Interactive, Integrated, Theme-Based Learning

  • What does interactive, integrated, theme-based learning mean?

    History Theme
    It means to take a history-based theme, such as Colonial America, Ancient Greece, or Renaissance Europe, and over the course of several months teach science, reading, writing, language arts, social studies, math, the fine arts, and the performing arts THROUGH that theme. It means that the students will be immersed in the theme-based unit through highly motivational, interactive simulation activities, where they take on the identities and the lifestyles of persons from the theme period – wearing the clothes, learning the music and arts, building the lodgings, collecting the artifacts, studying the literature and science of the time, and many other varied, hands-on activities that make learning come alive and appeal to the imagination and inherent desire to learn that is inherent in every child. The Odyssey Program takes learning from a remote abstract process and brings it into a world of living, meaningful educational experiences.

    Multi-age classrooms
    The Odyssey Program is organized around 3 multi-age "clusters": K12, 345 and 678. Our multi-age classrooms and blended grade levels allow students to progress at their unique development rates. For math, reading and literature, students are placed in groups according to their assessed needs. For all other subjects, students work in mixed-age teams of both older and younger students at a variety of academic levels. The curriculum of each cluster is open-ended, integrated, and interactive. Please learn more about each cluster in the sections below.

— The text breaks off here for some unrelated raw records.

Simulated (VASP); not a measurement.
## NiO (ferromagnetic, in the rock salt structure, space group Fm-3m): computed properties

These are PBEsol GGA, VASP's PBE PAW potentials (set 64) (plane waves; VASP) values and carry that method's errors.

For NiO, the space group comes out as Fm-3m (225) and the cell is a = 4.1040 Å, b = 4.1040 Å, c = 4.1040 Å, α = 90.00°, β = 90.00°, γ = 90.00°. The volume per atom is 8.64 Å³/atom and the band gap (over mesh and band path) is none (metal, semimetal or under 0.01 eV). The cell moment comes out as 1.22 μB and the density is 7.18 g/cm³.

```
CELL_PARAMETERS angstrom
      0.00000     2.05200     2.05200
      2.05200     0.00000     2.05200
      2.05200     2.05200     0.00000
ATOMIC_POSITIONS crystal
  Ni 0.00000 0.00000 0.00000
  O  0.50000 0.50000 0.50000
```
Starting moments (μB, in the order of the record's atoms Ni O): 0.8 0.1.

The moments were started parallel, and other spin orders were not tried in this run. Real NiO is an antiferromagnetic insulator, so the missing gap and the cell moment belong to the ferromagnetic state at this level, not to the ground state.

    Putting it All Together
    Having trouble imagining how this all comes together? Let’s say the History Unit the students in the 345 cluster are studying is Native People of North America and the European’s Exploration and Conquest of North America. The students might read for their Literature and Language Arts studies historic fiction novels and non-fiction books related to the Native Americans of this time period; for example, "Island of the Blue Dolphins", "Runner in the Sun", or "Rolling Thunder".
    Their Science unit might study the formation of the earth and the geology of the regions in which the Native Americans lived. They could also study astronomy, map making, ocean currents and weather systems, as those affected the explorers in their navigations to discover the New World.

    Enrichment activities related to this History unit might be a PowWow performance where they learn traditional Native America dances, and traditional songs and chants. The would learn drum-making, make traditional shawls, blankets and dresses authentic to the time period and people they are studying. Their studies would culminate in an extended Field Study trip to the Warm Springs Reservation, Yakima Reservation, and the Tilicum Village and Longhouse, where they would meet and study with Native Americans who live there.